Screen link: Learn data science with Python and R projects

I thought I would try my own way to solve this screen by using pandas groupby and dictionary comprehensions. Thanks to StackOverflow for the code to “rename” dictionary keys to their more verbose representations. I’m finding more and more uses for pop() all the time!

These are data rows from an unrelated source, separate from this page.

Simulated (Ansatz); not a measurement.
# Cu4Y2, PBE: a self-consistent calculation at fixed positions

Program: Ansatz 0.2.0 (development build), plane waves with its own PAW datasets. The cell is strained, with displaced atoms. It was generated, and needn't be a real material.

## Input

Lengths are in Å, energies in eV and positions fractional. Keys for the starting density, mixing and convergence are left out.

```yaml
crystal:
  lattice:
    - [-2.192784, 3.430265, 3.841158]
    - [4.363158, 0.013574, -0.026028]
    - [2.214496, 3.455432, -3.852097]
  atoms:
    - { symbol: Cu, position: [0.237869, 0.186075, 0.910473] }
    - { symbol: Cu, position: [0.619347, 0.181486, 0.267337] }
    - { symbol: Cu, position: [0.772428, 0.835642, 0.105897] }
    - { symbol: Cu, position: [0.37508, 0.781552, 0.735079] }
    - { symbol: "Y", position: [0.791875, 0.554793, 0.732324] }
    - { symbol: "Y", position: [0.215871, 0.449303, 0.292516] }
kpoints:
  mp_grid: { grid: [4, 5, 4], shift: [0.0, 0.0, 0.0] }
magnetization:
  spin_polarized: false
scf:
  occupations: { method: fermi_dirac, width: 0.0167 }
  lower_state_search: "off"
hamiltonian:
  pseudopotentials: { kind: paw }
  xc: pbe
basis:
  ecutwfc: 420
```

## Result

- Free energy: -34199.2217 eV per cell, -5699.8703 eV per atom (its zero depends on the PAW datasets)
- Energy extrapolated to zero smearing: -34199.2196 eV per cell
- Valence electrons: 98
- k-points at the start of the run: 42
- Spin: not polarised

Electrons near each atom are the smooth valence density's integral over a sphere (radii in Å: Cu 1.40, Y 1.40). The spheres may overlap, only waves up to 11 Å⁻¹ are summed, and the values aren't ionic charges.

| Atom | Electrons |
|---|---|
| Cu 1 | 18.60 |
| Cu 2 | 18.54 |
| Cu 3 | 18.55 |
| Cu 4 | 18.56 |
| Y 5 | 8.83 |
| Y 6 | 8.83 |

def z_score(value, array, bessel = 0):
    mean = sum(array) / len(array)
    
    from numpy import std
    st_dev = std(array, ddof = bessel)
    
    distance = value - mean
    z = distance / st_dev
    
    return z

import numpy as np

all_prices = dict(list(houses.groupby('Neighborhood')['SalePrice']))
hoods = ['NAmes', 'CollgCr', 'OldTown', 'Edwards', 'Somerst']
neighborhood_prices = {hood: all_prices[hood] for hood in hoods}
neighborhood_z_scores = {hood: z_score(200000, neighborhood_prices[hood]) 
                         for hood in neighborhood_prices}

# "Rename" dictionary keys to match the lesson
new_hoods = ['North Ames', 
             'College Creek', 
             'Old Town', 
             'Edwards', 
             'Somerset'
            ]
for old, new in zip(hoods, new_hoods):
    neighborhood_z_scores[new] = neighborhood_z_scores.pop(old)

# Assign key with lowest absolute value of z-score
best_investment = min(neighborhood_z_scores, 
                      key=lambda x: np.abs(neighborhood_z_scores[x]))